Three of the four teams with the most playoff experience in NFL history survived, and one of them had to exit since two of those four teams were playing each other.
This year, there were six new teams in the playoffs that didn’t make the postseason last year. Two of them – the Atlanta Falcons and the Cowboys – had byes. The other four – the Detroit Lions, Dolphins, Giants and Oakland Raiders – all lost, so maybe there is something to be said for recent playoff experience, too. Since the 12-team playoff format was adopted in 1990, at least four teams have qualified for the playoffs in every season that were not in the postseason the year before.

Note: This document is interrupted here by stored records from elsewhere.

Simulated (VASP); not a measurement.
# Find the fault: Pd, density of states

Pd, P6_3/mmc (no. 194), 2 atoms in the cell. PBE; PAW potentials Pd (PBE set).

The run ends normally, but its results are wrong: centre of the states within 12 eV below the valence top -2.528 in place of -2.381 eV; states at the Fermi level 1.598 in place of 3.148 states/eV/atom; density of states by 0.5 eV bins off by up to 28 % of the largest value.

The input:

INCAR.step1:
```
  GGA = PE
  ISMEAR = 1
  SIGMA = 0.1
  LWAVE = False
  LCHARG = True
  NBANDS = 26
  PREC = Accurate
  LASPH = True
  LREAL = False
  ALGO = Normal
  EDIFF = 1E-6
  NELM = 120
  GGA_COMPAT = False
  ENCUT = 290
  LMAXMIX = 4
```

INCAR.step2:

Home teams also had the advantage this year. All four wild-card winners were hosting games, but their challenges will increase this coming weekend as they face teams that had a bye. The No. 1 seed from both the AFC and the NFC have advanced to the Super Bowl in three consecutive seasons for the first time since the 12-team playoff format was adopted in 1990.
Overall, only 52 percent of the No. 1 seeds have advanced to the Super Bowl, with 12 No. 1 seeds winning the title (23 percent).
Experience also seemed to matter at the quarterback position. Four starting quarterbacks either made or will be making their first career playoff start in this postseason. Dallas QB Dak Prescott is the only one of the four that didn’t get that process started, but he and Houston Texans QB Brock Osweiler are the only first-timers remaining.
WILD CARD RESULTS
Houston 27, Oakland 14
Seattle 26, Detroit 6
Pittsburgh 30, Miami 12
Green Bay 38, New York Giants 13
OTHER WILD CARD ESSENTIALS
- The three B’s get high A’s for their performance as Pittsburgh’s Ben Roethlisberger, Le'Veon Bell and Antonio Brown were dominant on Sunday against the Dolphins. Roethlisberger connected with Antonio Brown on 50- and 62-yard touchdown passes in the first quarter and completed his first 11 passes, the second-longest streak by a Steelers player in a playoff game (14, Terry Bradshaw, 1983), according to the Elias Sports Bureau.
- Brown became the only player in NFL history to score touchdowns on plays of 50 yards or longer in the first quarter of a playoff game.
- The Steelers proved they effectively attack on the ground, too, as Bell carried the ball on all 10 plays of a touchdown drive, the first time in the expansion era that a team ran the ball on every play of playoff TD drive that long, according to Elias. Bell also set a Steelers playoff record with 167 yards on 29 carries.
- Aaron Rodgers set the Packers postseason record at Lambeau Field with 362 yards passing and four touchdowns. However, two Packers opponents – Neil Lomax (385 yards) in 1982 and Jeff George (366) in 1995 – have thrown for more yards in a postseason game at Lambeau Field, according to Elias.
- The Seattle Seahawks found good balance in Saturday’s 26-6 win over Detroit when RB Thomas Rawls set a Seahawks playoff record with 161 yards rushing and WR Doug Baldwin caught 11 passes. They became the third pair of teammates to have at least 150 yards rushing and 10 catches in a postseason game, per Elias, joining Barry Sanders and Brett Perriman (1993) for the Lions and DeShaun Foster and Steve Smith (2006) for the Giants.
- Texans DE Whitney Mercilus showed once again that his game elevates in the playoffs. He sacked Cook twice in Houston’s 27-14 win, giving him five sacks over two postseason games to tie for the most in a two-game span by any defensive player since sacks became an official statistic in 1982. The others, per Elias, were Kevin Greene (1988 and 1989 Rams), Terrell Suggs (2010 Ravens) and Von Miller (2015 Broncos).
- Eli Manning’s narrative of winning it all or winning nothing at all in the postseason continued. This time, it was winning nothing, as the Giants fell 38-13 in Lambeau. The only times Manning wins playoff games are in seasons in which he wins the Super Bowl, and he’s done that twice.
- Lions kicker Matt Prater became the first player to connect on two field of at least 50 yards – he hit from 51 and 53 yards – in an NFL playoff game, according to Elias. He scored the Detroit’s only points in a 26-6 loss to the Seahawks.
- The Lions were the only one of the 12 playoff teams that hadn’t won a division title since the NFL realigned in 2002. Of the other 11 playoff teams this year, New England has won 13 division titles, Green Bay nine, Seattle eight, Pittsburgh seven, Atlanta four, Dallas four, Houston four, New York Giants three, Kansas City three, Miami one and Oakland one since 2002.